Risk Analysis Report
22 March 2002
This document is a risk analysis report for the NEUMES Project. The aim of the report is to identify the main risks right now, and give an analysis of the risks. The two main risks are how to check the syntax of the Unicode NEUMES data in the XML tags and how to ensure backward compatibility between NeumesXML and the Digital Scriptorium Transcription DTD.

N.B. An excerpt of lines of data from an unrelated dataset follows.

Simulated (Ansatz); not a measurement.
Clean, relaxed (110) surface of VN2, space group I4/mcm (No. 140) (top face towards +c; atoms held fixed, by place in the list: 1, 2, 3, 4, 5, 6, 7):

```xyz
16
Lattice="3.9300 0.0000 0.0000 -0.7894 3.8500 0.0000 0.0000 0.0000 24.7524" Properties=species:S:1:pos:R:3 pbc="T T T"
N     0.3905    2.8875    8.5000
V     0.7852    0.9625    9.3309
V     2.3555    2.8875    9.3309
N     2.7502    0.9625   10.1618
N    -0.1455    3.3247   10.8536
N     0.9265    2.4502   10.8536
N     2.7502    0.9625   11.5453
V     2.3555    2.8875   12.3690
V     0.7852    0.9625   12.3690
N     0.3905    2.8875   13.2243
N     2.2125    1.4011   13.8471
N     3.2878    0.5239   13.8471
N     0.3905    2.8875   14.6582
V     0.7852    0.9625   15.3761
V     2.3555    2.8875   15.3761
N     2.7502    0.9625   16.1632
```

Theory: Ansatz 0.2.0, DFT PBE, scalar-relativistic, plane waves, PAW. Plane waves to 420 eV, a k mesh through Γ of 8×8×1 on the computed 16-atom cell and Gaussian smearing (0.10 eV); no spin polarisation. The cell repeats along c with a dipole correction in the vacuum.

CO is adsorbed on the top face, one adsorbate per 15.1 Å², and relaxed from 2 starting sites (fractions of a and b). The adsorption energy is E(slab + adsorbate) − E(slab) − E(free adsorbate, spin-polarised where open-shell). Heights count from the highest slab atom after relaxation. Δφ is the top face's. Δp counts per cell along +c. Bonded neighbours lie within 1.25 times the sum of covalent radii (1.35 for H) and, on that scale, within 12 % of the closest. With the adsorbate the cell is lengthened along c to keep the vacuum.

§ Check Syntax of the Unicode NEUMES data
The motivation for checking the syntax of the Unicode NEUMES data is to verify that a NeumesXML document is not only well-formed but that it is also a Schema-valid document. A NeumesXML document could be a well-formed XML document but it may not necessarily be NeumesXML Schema-valid or contain gramatically-correct strings of NEUMES transcription characters. Only well-formed and NeumesXML-valid documents should be processed. A context-free grammar for NEUMES data already exists. If an XML Schema is created for the context-free grammar, existing parsers can be used to perform validation not just on the meta-data but also on transcription character strings. The Xerces parser is freely available and can be used for this purpose. Xerces supports UTF-8.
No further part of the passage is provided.